Midget Farrelly : Design Interview, 1967-1968.

Farrelly, Midget : An interview on the progress and development
of the modern surfboard
with Midget Farrelly.
Surf International
Vol. 1. No. 3  February 1968, pages 34 to 37.

Introduction.
The interview, most probably conducted by editor John Witzig, reprises Midget's view of Australian (Sydney) surfboard design developments through 1967.
Despite the publishing date of February 1968, it was clearly conducted in December 1967 before both visited Hawaii at the end of the year. 
Page 34

An interview on the progress and
development of the modern surfboard
with Midget Farrelly.



'I am looking for a different kind of wave, the kind that throws the power up behind you and sends the board skittering on its rail and its fin so that you
have got to get your body out over the board and the water and be like that
man on the motor bike.'


[Photograph by John Wizig: Bob McTavish, Yagen, 1967.]

Page 35

Could you explain in basic terms just what has happened to surfboards in the last twelve months?

Well, nothing really radical has happened to the majority of boards yet, but there is a general trend towards a shorter board.

Last summer it seemed everyone was riding nine feet.
We had come down from around nine five, nine six, and they were considered short boards.
During the winter, boards went a little farther.
I remember midway through the winter I made my first 8 foot 8 board and I thought that was short, but then about September they started to go even farther.
Generally they have gone down six inches to a foot and in the last three months the top surfers have dropped their lengths down two feet.

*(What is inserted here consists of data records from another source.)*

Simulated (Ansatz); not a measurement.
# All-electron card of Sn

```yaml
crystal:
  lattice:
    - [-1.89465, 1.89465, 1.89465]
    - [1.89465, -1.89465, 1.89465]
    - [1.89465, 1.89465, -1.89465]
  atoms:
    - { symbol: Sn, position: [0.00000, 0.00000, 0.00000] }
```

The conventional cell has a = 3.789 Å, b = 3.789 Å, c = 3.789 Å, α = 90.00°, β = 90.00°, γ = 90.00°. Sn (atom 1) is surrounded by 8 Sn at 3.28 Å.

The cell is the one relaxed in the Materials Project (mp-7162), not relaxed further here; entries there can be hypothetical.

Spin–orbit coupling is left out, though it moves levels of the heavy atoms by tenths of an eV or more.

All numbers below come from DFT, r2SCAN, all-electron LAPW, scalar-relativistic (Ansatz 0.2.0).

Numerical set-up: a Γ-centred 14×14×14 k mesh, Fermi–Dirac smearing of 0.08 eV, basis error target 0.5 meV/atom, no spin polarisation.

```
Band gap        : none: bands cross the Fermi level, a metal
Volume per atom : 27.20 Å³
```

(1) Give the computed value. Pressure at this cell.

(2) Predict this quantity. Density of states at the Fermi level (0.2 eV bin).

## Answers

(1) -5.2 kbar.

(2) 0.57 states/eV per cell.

Any other basic differences except length?

Yes.

The problem has always been if you make a shorter board how do you get it to do everything a long board does.
I think most of the good surfers now realize it's not one dimension of a surfboard that guarantees that it works.
As we get a little bit more sophisticated with design we are looking towards displacement volume to give us a true measurement of a surfboard.
While we have gone down in length we have come up in a few other things.
The design is so radical that we do need a basic thickness of at least three inches.
The introduction of the V bottom means more defined planing areas, more positive areas on the bottom of the board.
Rail shape has changed from a pointed, critical, radical rail to a softer, rounder, more oval rail.
The general rocker of a surfboard has been altered.
The nose is kicked radically while the tail flows away in a soft line.
So you have got the V, the more defined planing areas, nose rocker, and the change in rail shape, but I think most significant and obvious change is in outline.
We have almost got a very basic old fashioned outline: big, wide, square tail, parallel rails and a blunt nose.
You wouldn't say that the boards of today are beautiful at all.

Do you equate all this change with definite progress in surfboard design?

Well, I have to look at why I changed my board and I feel that I am progressing.

When I look around at some of the other shops I think they are progressing too, because we don't change the board and then change the style nowadays.
What I thought of- we've ridden the flats of the waves, we've ridden down the waves, we've ridden across the waves, and at different times under freaky circumstances we have ridden up the wave.
It would be more exciting if we were able to use gravity or centrifugal force to hold us up under the wave in the lip, and this can only be achieved through power drive or sharp acceleration or some kind of sustained momentum into the top of the wave and out of the top of the wave.
I think it all stems from the re-entry or whatever you want to call it.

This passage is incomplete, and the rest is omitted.